T-Mobile told FCC staff from the Consumer and Governmental Affairs Bureau and Office of Economics and Analytics that T-Mobile Accessibility "would like to maintain and expand its IP relay offering" and "must be adequately compensated" to do so, said an ex parte posted Tuesday in docket 03-123. T-Mobile, which is the sole remaining certified IP relay provider, recommended adopting price cap regulation if not a ratemaking methodology based on a "modified version of the multistate average rate structure" (see 2112210045). It's "essential that the initial rate under a price cap system is set at a level that would give providers a fair opportunity to recover all of the costs incurred in providing IP relay service, along with an adequate operating margin," T-Mobile said.
AT&T and Northrop Grumman are joining on R&D into a 5G-based open-architecture offering that will connect a wide array of DOD distributed sensors and data, AT&T said Tuesday. Northrop Grumman CEO Kathy Warden at an Axios event Tuesday said the DOD's current architecture is numerous siloed platforms never designed to inter-communicate, and the joint work with AT&T is to create means for connecting them and allowing them to interface. She said there should be a prototype within a year, but implementation could take years.
Ariel completed its acquisition of 52.5% of video relay service provider Sorenson, the companies announced Monday (see 2203230044). The deal will "enable us to ... improve the overall Deaf and hard-of-hearing communication experience, and accelerate [research and development] and next-generation technology investments to promote functional equivalency across the diverse communities we serve," said Sorenson CEO Jorge Rodriguez.
Frontier asked the U.S. District Court of Connecticut for a default judgment against Mobi Telecom and its owner, Davinder Singh, on its claim that Singh and his company facilitated illegal robocalls, said a motion posted Tuesday in case 3:22-cv-00218 (see 2202090054). Mobi did "nothing to stop the robocallers from using its service, despite receiving notices and being fully aware of the fact that they are utilizing its networks," Frontier said, noting the company "has failed and refused to appear, plead or otherwise defend this action." Mobi Telecom couldn't be reached for comment.

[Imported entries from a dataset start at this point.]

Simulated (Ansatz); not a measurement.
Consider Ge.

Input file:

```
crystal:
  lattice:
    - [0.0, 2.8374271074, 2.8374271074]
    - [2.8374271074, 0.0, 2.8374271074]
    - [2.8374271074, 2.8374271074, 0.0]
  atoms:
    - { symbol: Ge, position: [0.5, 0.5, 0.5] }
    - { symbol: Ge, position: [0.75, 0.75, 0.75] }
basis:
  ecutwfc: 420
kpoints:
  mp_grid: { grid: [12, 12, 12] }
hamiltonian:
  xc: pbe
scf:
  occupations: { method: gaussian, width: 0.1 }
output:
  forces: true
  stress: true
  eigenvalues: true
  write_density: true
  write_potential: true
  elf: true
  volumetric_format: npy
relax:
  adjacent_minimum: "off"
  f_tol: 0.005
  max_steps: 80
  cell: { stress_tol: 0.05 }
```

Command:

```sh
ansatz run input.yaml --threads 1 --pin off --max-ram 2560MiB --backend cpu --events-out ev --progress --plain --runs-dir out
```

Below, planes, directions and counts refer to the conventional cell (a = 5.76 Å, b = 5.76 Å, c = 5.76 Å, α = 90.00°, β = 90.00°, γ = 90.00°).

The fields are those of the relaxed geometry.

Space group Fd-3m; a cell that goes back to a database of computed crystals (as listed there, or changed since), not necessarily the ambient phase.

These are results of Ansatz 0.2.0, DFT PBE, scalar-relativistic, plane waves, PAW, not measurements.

The FCC plans its second virtual public hearing on consumer broadband labels on April 7 at 1:30 p.m. EDT, said a Consumer and Governmental Affairs Bureau public notice Wednesday in docket 22-2 (see 2203110064). Speakers will include consumers, experts from nonprofit organizations, and academics, who will focus on "how to make the broadband labels useful" and the "specific information consumers need." The hearing will also focus on research on how consumers "interpret information and make informed decisions."
FCC Chairwoman Jessica Rosenworcel said Monday the FCC signed memorandums of understanding to share information and cooperate on robocall investigations with six more states and Washington, D.C. Rosenworcel wants agreements with every jurisdiction (see 2202170063). “The FCC and these state leaders share a common enemy: robocall scammers targeting consumers and businesses around the country,” she said. The agency reached agreements with Connecticut, Idaho, Kentucky, Minnesota, New Jersey and Wyoming.
The FCC’s Consumer Advisory Committee will meet virtually April 26, 1-3 p.m. EDT, the FCC said Friday. Among the topics will be a recommendation on consumer broadband labels, the FCC said.
The FCC Wireline Bureau extended through June 30 its waiver of Lifeline program document requirements for reverification, recertification, general de-enrollment, and income for subscribers in rural areas on tribal lands, said an order Friday in docket 11-42 (see 2203170030). The order noted this "will likely be the bureau's final extension of these waivers."
“While there is more work to be done,” the Cross-Sector Resiliency Forum has been a success two years after it started, representatives of CTIA, the Edison Electric Institute, NCTA and USTelecom told aides to FCC Commissioners Brendan Carr and Geoffrey Starks. The forum “continues to facilitate the sharing of service expectations and planning needs to enable better coordination during emergency and disaster events,” said a filing posted Thursday in docket 11-60. The forum “plans to reconvene in late spring 2022 to assess progress” and “prepare for the 2022 hurricane and wildfire seasons.”
The FTC and Frontier will go to trial Sept. 6 on the agency's claim the telco misrepresented its DSL speeds to customers, pending the FTC's review of a proposed settlement Frontier presented, wrote U.S. District Court for the Central District of California Judge Gary Klausner in a Friday order in case 2:21-cv-04155 (see 2110040066). Frontier didn't comment on its proposed settlement. The case was originally scheduled to go to trial in July.